First proposed by Howard Gardner, existential intelligence is one of nine theorized intelligences and is considered to be amoral – that is, it and the other eight categories of human intelligence can be used either constructively or destructively.

Showing posts with label time management. Show all posts
Showing posts with label time management. Show all posts

Friday, December 17, 2010

More on the Power of Limits

Anyone familiar with traditional quilting knows it originated, at least in part, from the need to use worn out clothing and scrap fabric. Sewing bits together was a functional act of making driven by the goal to produce a bed cover that would keep someone warm on a cold winter night. Who knows when the tedium of hand stitching ignited the veritable inner light bulb – the maker’s realization that the scraps could actually be sewn together to produce a pleasing pattern? A single thought possessed the power to turn an endlessly tedious chore into an exciting task charged with potential.

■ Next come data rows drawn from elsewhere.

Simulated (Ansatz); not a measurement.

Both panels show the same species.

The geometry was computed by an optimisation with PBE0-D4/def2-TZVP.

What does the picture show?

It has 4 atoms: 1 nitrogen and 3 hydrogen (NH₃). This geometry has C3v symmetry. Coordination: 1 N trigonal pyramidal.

Welcome to another conversation about the power of limits. This week I’ve been with my sister, logging a week of chemotherapy. Sitting and thinking, or trying not to think, is part of the game. I brought along twelve pieces of a current series, each of which required hand stitching in order to be complete.

I thought I brought all the thread I needed, but in one of those last minute packing flails of omission, I never packed four of the perle cotton colors I intended to bring along. Drat. A small town. Twenty four inches of snow. What to do?

The second morning I walked to a spiffy store called Dig. In addition to the fresh home furnishings, indy craft books, and objects Dig features, there was a rack of sewing thread. Not the richly saturated perle cotton colors I prefer, but a solid selection of cotton sewing threads. I switched mental gears and selected the colors I needed, and then a few more.

As is often the case, the lighter weight thread was a better match to my art work than the perle cotton I’d brought, which was all wrong in terms of scale. Making blows my mind on a regular basis. The thing I think will be the perfect resolution is too big (and overwhelms) too small (and disappears) the wrong color (I didn’t take the colors around it seriously enough) or just plain wrong. (Get out the critique sheet and figure out what went screwy.)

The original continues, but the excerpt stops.